Political Prisoners of the Empire  MIAMI 5     

     

O U R  A M E R I C A

Havana.  April 26, 2012

One hundred years of struggle for Chilean Communists

Joaquín Rivery Tur

The Communist Party of Chile (PCCh), over the course of its 100 years of existence has found ways to translate into action its desire for liberty and social justice in this South American country.

Its significant prestige was evident during the massive student demonstrations last year which challenged President Sebastián Piñera’s right-wing government. In the vanguard of the movement were Karol Cariola, Secretary General of the Young Communists and Camila Vallejo, a member of its executive and currently Vice President of the nation’s Student Federation. Thousands of students demanded a free, quality education and did not retreat despite brutal repression. Communists also supported the demands of workers and the massive protests against the government’s neoliberal policies, as well as calls to reform the Constitution.

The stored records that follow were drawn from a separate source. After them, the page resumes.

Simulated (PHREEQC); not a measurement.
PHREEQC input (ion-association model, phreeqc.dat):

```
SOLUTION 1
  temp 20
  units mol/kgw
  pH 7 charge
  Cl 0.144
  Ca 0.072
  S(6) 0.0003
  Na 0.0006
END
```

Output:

The PCCh finds itself in a good position, as it nears the 100th anniversary of its founding as the Partido Obrero Socialista, (Socialist Workers’ Party) on June 12, 1912 by typographer Luis Emilio Recabarren, along with 30 miners and workers in the northern Chilean city of Iquique, within the offices of the newspaper El Despertar de los Trabajadores (The Workers’ Awakening).

The name was changed at the party’s 2nd Congress, January 2, 1922, when members voted to join the Communist International.

Given the crisis facing Chile at that time, early in the 20th century, the recently created party called for the proletariat to take power and make a revolution, initiating a struggle which was immediately answered with ferocious repression by the ruling bourgeois class.

Over decades of struggle, Chilean Communists have faced periods of intense persecution and were obliged to function underground on a number of occasions, reconstituting them selves again and again. Members were attacked, imprisoned and murdered, as was the renowned singer-songwriter and Marxist Víctor Jara whose torture and death was one of the worst crimes of the 17-year Augusto Pinochet dictatorship, which could not eliminate Communist ideas in Chile, despite its brutality.

In 1933, the PCCh was part of the Popular Front in an alliance with the Socialist Party, the Radical Democratic Party and the Workers’ Federation, giving it more weight in Chilean politics and participated in international efforts to provide material, moral and political support to the Soviet Union during WWII.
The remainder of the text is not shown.